Josh Marshall, on the signs of a Republican resurgence in November:
In general, I think the big political tell over the last couple months is the mounting evidence of a stalled recovery coupled with the fact that administration is basically backed into a position of immediate fiscal retrenchment which means we may be tossed back into the water. But this time with our hands tied behind our back.
My own sense is that the first 19 months of Democratic control of the Executive and Legislative branches of the federal government has been a missed opportunity, and an enormous one.
When Obama and the new congress took office, they had a country which was staring terrified into the abyss, angry at the oligarchs who created that abyss, and ready to be led in a new direction by the soaring rhetoric of Hope from their new president. The Reagan/Gingrich-Era conservative revolution was about played out, and people were ready for a change.
This, by the way, is very similar to the election of 1980, if you switch parties and political philosophies. When Ronald Reagan took office in 1981, there was a general sense in the country that after the hope and idealism of the Democrats from the Kennedy Era through the 1960s, liberalism was fractured, tired, and was not up to addressing the problems the country faced by that time; spiraling crime rates, rampant and stubborn inflation, a listless economy that lacked the dynamism and world-beating energy it had in the 1960s.
The accuracy of that assessment is certainly debatable; my only point is, that's where the country was.
The mood of the country in 2008 (and since) has been a mirror image of 1980 - just reverse the parties and some of the economic details, and the above description of the Democratic Party circa 1980 compares very closely with the Republican Party circa now.
This was (and still is) a shining, golden opportunity for a charismatic Democratic leader to begin a New Progressive Era in American political life. The story the Right has been selling for decades - that if only government got out of the way of business, it would boom and benefit everyone - is now easy to dismiss as the fairy tale it was: Between 1980 and 2010, the productivity of the average America worker increased by over 40%, while the median wage barely budged. All the benefit of those productivity increases went to the top of the wealth ladder, and stayed there. People were actually talking about things in just those terms in 2008, and they still are.
Barack Obama has accomplished some good things in the last 19 months. I don't deny that.
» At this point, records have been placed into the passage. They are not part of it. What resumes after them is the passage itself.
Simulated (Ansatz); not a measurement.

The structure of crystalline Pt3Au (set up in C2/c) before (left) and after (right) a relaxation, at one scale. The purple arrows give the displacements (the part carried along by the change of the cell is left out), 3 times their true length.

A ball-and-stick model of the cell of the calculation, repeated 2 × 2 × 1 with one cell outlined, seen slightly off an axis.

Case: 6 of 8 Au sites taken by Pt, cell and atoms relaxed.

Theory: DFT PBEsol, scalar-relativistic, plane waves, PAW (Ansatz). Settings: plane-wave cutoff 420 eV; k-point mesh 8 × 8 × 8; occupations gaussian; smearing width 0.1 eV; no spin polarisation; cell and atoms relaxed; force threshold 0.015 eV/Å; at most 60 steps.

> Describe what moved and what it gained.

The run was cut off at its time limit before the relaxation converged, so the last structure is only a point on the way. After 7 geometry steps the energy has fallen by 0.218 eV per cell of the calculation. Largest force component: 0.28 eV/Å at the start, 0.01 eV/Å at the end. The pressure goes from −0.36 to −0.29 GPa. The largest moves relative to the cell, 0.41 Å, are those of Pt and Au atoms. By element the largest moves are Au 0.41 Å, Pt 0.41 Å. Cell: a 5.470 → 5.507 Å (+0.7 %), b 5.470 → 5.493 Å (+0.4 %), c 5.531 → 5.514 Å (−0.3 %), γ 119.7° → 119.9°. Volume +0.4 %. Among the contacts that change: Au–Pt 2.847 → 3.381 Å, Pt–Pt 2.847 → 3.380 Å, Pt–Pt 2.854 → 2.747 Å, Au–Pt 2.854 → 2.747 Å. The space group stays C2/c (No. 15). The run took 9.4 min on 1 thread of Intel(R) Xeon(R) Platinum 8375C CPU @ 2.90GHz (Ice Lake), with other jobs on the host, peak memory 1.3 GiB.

My point is that he could use the current crisis to accomplish great things, and be remembered as one of our great presidents, if only he focused less on "putting [incremental] points on the board" as Rahm Emanuel and David Axelrod seem to be pushing him to do, and make it his mission to remake the whole conversation and agenda in America along progressive lines. As Reagan did with conservative ideas, so Obama and the Democrats must do with progressive ones.
The opportunity is still there; the circumstances of our country now demand it; but it will happen only if the Democrats seize it.